If you’ve been researching contractors for a residential paving project (such as a driveway or walkway), you might have come across some terminology that you don’t recognize. Most people know about asphalt and concrete, and even parking lot striping – but beyond that, the paving industry is largely a mystery to people.

One of the terms people come across is “industrial paving” – and this usually doesn’t mean much, unless you take the time to research it. So what exactly is “industrial” paving, and how is it different from commercial or residential paving?

Basically, industrial paving is any type of paving (whether asphalt, concrete, or even brick paving) that takes place within a large industrial area, and for industrial purposes. Examples include factory floors, cargo zones, loading docks, ports, large parking lots, gas stations, airports, housing developments, shopping malls, and municipal developments.

Another important thing to realize about industrial pavement projects is that in many cases, they will sustain a lot more wear and tear than ordinary surfaces. For example, there will often be heavy machinery and traffic operating on this pavement, and as such, it needs to be designed and installed in a way that resists this constant wear and tear, and stands the test of time. Otherwise the area will be dogged with constant repair issues, and the overall lifespan of the pavement will shorten considerably. A company or corporation in need of industrial pavement is making an investment in the future, and they expect that investment to last. The productivity, safety and efficiency of the business is directly affected by what kind of result is achieved.

Challenges of industrial paving

When a professional contractor works on an industrial paving project, there many new considerations that come into play. For example – since there is often other work going on at these sites, it’s not possible to simply suspend operations while the paving is done. Also, it’s often necessary to demolish and excavate various areas of the work site. Then the rebar (support system for pouring concrete) needs to be done, in addition to pouring the concrete or asphalt itself. All of these challenges must be met within strict timetables, and strict parameters of safety.

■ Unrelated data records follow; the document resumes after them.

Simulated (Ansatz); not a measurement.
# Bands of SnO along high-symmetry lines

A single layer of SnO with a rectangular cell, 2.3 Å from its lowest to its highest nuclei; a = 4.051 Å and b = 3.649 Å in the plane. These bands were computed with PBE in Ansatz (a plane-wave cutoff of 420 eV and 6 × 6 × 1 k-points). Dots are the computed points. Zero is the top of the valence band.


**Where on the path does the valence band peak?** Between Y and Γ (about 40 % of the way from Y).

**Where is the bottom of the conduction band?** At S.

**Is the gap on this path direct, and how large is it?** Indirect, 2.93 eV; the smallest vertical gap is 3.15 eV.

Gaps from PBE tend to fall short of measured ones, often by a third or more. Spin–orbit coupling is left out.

Where to go for your industrial paving needs

As you can see, industrial paving is one area where businesses and corporations definitely don’t want to cut corners. There are so many variables and opportunities to make mistakes, and when you’re in an industrial setting, mistakes are costly. That’s why it’s so important to choose your contractor wisely. If you find an organization that’s been around a long time, and has built up a long record of success pertaining to industrial projects in particular, you’ll have a much better chance of achieving the best results without having to worry about irregularities in cost, safety, scheduling, and the final results. In the end, industrial pavement is all about increasing your productivity and making things easier. The best contractors understand this, and work meticulously to uphold those ideals in every project they undertake.